The Wayfarer’s Song, Installment 1

November 3, 2014

An experiment in point of view.


Here, halt, I pray you, make a little stay,

   O wayfarer, to read what I have writ,

And know by my fate what thy fate shall be.

   What thou are now, wayfarer, world reknown,

I was, what I am now, so shall thou be.

   The world’s delight I followed with a heart

Unsatisfied: ashes am I, and dust.

Alcuin’s Epitaph

Friends, I give you two themes to ponder: wayfarer and counterfeit humbug confidence man. I know what I am on any particular day, do you? Be not deceived, my friends, God is not mocked, said the Preacher. To each his own… Men of bad judgment quest after Fortuna and ignore the good that they hold in their hands until they have lost it. America may be the land of restless wanderers, but the wayfarer learns that we meet all of life’s great tests alone with our maker. Wayfarers and seafarers seek a better tomorrow, where only the mighty are celebrated. The wayfarer’s song tells of epic journeys. A wayfarer develops his own daily narrative for survival… even if he, like a Robinson Crusoe, only counts days as ticks on a wood slab. His blues come to us still, though Dame Fortune is rarely out-rightly named. The lives of ordinary men overlap, captured in ephemeral tunes – born, short-lived, and then doomed to oblivion – unless through serendipity they merge into the stream of historic memory. Self-conscious poets, lacking the artfulness of great bards, simply embellish popular tunes that linger in their consciousness.

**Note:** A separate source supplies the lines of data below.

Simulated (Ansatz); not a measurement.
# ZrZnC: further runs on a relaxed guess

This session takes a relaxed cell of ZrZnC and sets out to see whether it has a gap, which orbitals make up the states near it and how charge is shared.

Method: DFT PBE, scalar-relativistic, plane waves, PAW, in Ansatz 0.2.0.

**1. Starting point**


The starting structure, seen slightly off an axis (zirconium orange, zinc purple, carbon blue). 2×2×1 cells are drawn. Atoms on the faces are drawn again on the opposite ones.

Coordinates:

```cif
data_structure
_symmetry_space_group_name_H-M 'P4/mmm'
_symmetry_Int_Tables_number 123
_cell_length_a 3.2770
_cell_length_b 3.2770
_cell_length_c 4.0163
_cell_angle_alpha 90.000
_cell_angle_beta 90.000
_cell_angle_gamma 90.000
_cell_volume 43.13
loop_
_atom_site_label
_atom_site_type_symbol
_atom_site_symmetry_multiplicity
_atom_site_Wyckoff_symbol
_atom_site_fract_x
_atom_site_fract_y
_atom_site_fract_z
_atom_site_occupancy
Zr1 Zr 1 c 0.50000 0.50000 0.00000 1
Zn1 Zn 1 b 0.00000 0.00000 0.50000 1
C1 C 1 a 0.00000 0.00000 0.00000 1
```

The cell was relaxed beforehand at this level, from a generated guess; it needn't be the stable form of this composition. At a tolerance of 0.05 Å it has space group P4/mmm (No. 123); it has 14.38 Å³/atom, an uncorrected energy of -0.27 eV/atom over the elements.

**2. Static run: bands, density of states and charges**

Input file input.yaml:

Each wayfarer constructs a persona (a way of presenting himself) within the American dream of having a decent place to call home and enough resources to start a family. To each his own… sometimes the construction is a deconstruction of the American way of life. To each his own… some times the construction is a pretense, feigned to defraud. While the wayfarer experiences varied degrees of success; meanwhile, through their toil, they expand the boundaries of America and the semantics of what it means to be a man. As for me, I am a loving wayfarers: I lean towards the exotic; I follow hoops that are of low self-esteem. I wear them down with my unrelenting artfulness then move on before their male protectors can detect me. I wish to love, and I cannot; I wish not to love, and I cannot.